The Atelier as a living Guild practice
Companion, artist and print maker David Borrington writes about the philosophy that inspires his work and that of his fine art Atelier, Dekkle, which specializes in Intaglio, Relief, Stone Litho, and Digital to Analogue printing, blending tradition with modern techniques. and


The Atelier as a Living Guild Practice
As Companions of the Ruskin Guild, we are not simply caretakers of an idea, but participants in something still active. Ruskin was never interested in reverence without practice. What mattered to him was how thought lived in the world, through labour, education, and the conditions under which work was made.
My own studio operates very much in that spirit. It is a small printmaking atelier, not because it has ambitions to grow into something larger, but because its scale is intentional. It allows for attention to materials, to process, and to the relationship between making and thinking. In that sense, the studio functions less as a conventional business and more as a working continuation of guild principles.
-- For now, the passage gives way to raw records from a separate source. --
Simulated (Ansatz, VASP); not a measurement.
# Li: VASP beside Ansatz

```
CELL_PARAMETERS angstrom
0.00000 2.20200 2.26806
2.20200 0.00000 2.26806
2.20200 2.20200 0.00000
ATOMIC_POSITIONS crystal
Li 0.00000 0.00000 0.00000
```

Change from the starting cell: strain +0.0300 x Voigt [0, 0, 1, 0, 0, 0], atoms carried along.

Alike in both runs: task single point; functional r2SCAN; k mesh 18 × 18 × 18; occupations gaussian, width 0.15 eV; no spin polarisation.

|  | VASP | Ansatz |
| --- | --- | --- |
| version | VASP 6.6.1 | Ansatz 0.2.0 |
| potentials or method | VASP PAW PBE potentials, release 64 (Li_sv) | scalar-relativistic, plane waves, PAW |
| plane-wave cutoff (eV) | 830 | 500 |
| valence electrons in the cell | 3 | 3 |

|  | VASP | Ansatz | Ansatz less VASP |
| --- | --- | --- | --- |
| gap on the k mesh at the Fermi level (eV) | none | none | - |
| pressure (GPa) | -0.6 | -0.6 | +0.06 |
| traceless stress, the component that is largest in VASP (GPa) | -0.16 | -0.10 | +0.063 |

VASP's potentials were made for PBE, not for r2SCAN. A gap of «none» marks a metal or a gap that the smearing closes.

Strictly speaking, it is probably not a business at all. My accountant would certainly agree with that, as would my bank account. And yet, somehow, we make it work. Not because it is efficient, but because it is necessary. Making, teaching, and thinking still need physical spaces in which to happen properly.
Printmaking sits naturally within this tradition. It is a craft grounded in discipline and repetition, yet inherently social. Prints are made to move. They circulate ideas without surrendering the integrity of the work. William Morris understood this instinctively. His commitment to beauty was never separated from access, nor was his politics divorced from labour. For Morris, the act of making was already a social position.
My own print practice often engages with social and political themes, but it does so through process rather than declaration. Printmaking slows thought down. Decisions carry weight, and once made, they remain visible. That constraint encourages reflection rather than reaction, which feels increasingly important in the present climate.
Alongside the atelier, we run a small independent art school offering tuition in both traditional and contemporary printmaking. The emphasis is not on novelty or professional packaging, but on transmission. Skills are learned through observation, shared problem-solving, and time spent working in close proximity to experienced practice. This model owes far more to the workshop and the guild than to modern institutional teaching.
William Morris believed that education separated from making diminished both. That belief underpins the studio’s approach. Students are not treated as consumers or future outputs, but as makers entering into a relationship with materials, history, and responsibility.
Independence is central to this way of working. Operating outside large institutions allows the studio to remain faithful to processes that take time and resist efficiency. It also allows space for political and philosophical work that is thoughtful rather than didactic. The studio does not exist to reinforce consensus, but to encourage clarity.
Importantly, the atelier is not a closed space. It is open to Companions and members of the Ruskin Guild. Whether through visiting, working, teaching, or simply talking, the studio is intended as a place of exchange. A contemporary workshop where ideas, skills, and concerns can be shared across practices and generations.
In an age dominated by scale and abstraction, the small atelier remains quietly purposeful. It insists that value lies in attention, that learning requires presence, and that craft is not a retreat into the past, but a living continuity.
If the Guild endures, it does so not only through formal structures, but through places like this. Modest rooms where work is visible, knowledge is passed on, and making remains inseparable from thought.